On January 29 the Outsider Art Fair will launch its 23rd edition, boasting 50 exhibitors (its most ever) at Center 548 in Chelsea, all part of a trend owner Andrew Edlin (of the eponymous gallery) sees as a growing demand and relevance for outsider art in the past few years.
As examples he cited the sale of a Henry Darger work at Christie’s Paris in December for over $700,000 and the prevalence of outsider artists (generally defined as those who work outside the art systems of their time or without training) in the last Venice Biennale, or at the most recant Carnegie International.
“More than ever contemporary collectors are buying outsider art,” he posited, naming the “blue chip” artists as Darger, Martin Ramirez, Grandma Moses, and James Castle, adding Augustin Lesage, a French artist from the late 1920s, a work of whose sold for $519,238 last year at auction, according to Artnet.
The fair will host a talk at Christie’s discussing that market the week of the fair.
But Edlin invited non-collectors to visit as well.
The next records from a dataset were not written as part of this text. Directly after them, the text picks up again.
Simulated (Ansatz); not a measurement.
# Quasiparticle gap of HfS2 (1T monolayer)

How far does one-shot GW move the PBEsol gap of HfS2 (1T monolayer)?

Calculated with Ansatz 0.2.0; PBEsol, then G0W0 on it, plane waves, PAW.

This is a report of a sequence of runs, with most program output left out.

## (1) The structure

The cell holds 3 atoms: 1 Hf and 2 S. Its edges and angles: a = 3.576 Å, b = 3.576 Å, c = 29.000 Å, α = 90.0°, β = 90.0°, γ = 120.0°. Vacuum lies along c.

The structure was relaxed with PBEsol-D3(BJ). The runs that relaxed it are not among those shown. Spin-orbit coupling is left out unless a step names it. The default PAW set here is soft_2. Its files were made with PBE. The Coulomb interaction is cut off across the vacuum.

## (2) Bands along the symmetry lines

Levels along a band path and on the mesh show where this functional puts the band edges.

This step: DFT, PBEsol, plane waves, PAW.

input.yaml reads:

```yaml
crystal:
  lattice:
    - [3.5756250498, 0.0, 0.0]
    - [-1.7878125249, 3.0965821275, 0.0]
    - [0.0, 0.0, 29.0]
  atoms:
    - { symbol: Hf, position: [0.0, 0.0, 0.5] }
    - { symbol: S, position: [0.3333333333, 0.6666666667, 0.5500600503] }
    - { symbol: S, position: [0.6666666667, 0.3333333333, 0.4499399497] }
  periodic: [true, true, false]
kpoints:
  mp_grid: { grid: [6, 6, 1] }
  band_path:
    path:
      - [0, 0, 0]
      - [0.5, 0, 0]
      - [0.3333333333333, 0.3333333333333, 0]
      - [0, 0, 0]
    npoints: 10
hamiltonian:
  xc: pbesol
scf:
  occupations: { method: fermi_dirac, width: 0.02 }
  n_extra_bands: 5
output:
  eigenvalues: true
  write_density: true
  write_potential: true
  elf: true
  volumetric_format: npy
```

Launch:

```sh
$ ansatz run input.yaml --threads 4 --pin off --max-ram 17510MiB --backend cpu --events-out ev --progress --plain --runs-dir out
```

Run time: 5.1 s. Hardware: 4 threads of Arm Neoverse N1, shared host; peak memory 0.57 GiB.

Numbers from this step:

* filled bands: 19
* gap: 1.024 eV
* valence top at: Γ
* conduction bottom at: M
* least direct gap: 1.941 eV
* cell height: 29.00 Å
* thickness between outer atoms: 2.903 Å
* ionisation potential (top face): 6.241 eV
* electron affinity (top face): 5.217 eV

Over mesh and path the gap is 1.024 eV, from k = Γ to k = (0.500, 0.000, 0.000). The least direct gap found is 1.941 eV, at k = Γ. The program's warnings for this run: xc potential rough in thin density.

“I think in general people respond to how fresh the work is,” he said, “and that’s to a large degree because it’s not derivative. All contemporary art is based on, or certainly informed by, art historical references. The fact that these artists are not working in that continuum—most of the times the audience isn’t even in the equation when these [outsider] artists are making the work—that’s why the work is so radically individualistic, over anything else you see at any art fair, and right when you walk in you can see there are just things that you don’t see at any other fair.”